Achieving open justice in criminal cases where the victim is the defendant’s own child can be challenging.
Courts often impose anonymity orders willy-nilly under Section 39 of the Children and Young Persons Act 1933 in such cases to prevent identification of the child.
Leaving aside the question of inappropriate orders, where the child is too young to be affected by publicity or is not actually concerned in the proceedings, one major problem is that such orders may result in undeserved anonymity for the adult offender as well as the child, contrary to open justice principles.
It is the broad ambit of a run-of-the-mill Section 39 order that causes the difficulty. But perseverance in challenging such restrictions can pay dividends, as the Lincolnshire Echo found this month in a child cruelty case.
The standard wording of a Section 39 order bans the media from revealing the name, address, school or any picture of the child concerned in the proceedings.
Significantly, it also bans the publication of ‘any particulars’that are likely to lead, indirectly, to the child’s identification.
There’s the rub. If the adult offender is named in press reports in accordance with open justice, and particulars of the allegation are included, such as ‘assault on a three-year-old boy in a bedroom”, the child victim is likely to be identifiable to at least those who know that the defendant has a young son – thereby technically breaching the Section 39 order.
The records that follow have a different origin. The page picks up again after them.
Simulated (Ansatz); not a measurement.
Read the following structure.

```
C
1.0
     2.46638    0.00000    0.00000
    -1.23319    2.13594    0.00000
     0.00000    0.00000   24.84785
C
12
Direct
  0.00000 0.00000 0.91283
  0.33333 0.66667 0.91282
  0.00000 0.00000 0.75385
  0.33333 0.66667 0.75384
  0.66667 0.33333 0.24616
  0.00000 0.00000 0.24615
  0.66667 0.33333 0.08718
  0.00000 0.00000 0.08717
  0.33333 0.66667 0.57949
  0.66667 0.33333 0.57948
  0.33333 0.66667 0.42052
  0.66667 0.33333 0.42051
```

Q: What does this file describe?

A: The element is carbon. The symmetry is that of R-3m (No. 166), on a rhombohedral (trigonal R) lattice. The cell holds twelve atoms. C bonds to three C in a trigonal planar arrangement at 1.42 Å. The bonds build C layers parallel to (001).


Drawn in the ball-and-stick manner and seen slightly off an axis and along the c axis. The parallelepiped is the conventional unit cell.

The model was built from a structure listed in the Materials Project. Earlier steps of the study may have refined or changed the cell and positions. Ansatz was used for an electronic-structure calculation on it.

However, the recent prosecution of 22-year-old Kelly Tollerton at Lincoln Crown Court for child cruelty after she left her two-year-old son home alone and went out with her boyfriend, showed the merit of journalists persistently chipping away at such widely-drawn Section 39 orders.
Parts of the media named Tollerton at the outset, riskily revealing that she was accused of leaving a child alone at a flat.
The judge initially said identifying her in reports would lead to the identification of the child, breaching the restriction.
But after renewed representations by the Press Association, joined by the BBC, the judge conceded that Tollerton could be named albeit that the mother-son relationship must not be.
The Lincolnshire Echo then tried a different tack. After the jury returned guilty verdicts, the paper persuaded the judge in written submissions to delete from the standard Section 39 wording the troublesome prohibition on revealing ‘any particulars calculated to lead to the identification of the child”.
With that snare gone, the media were free to identify both Tollerton and her relationship to her victim, giving the public a fuller picture of her offences and providing more open justice.
Reporters could still not name her son, who was aged four by the time of the trial, or publish his current address, photograph or any nursery details. But that had never been their focus.
It’s a reminder that asking for orders to be varied rather than lifted entirely can be a useful plan B tactic and that repeated representations about open justice will sometimes be allowed and worthwhile.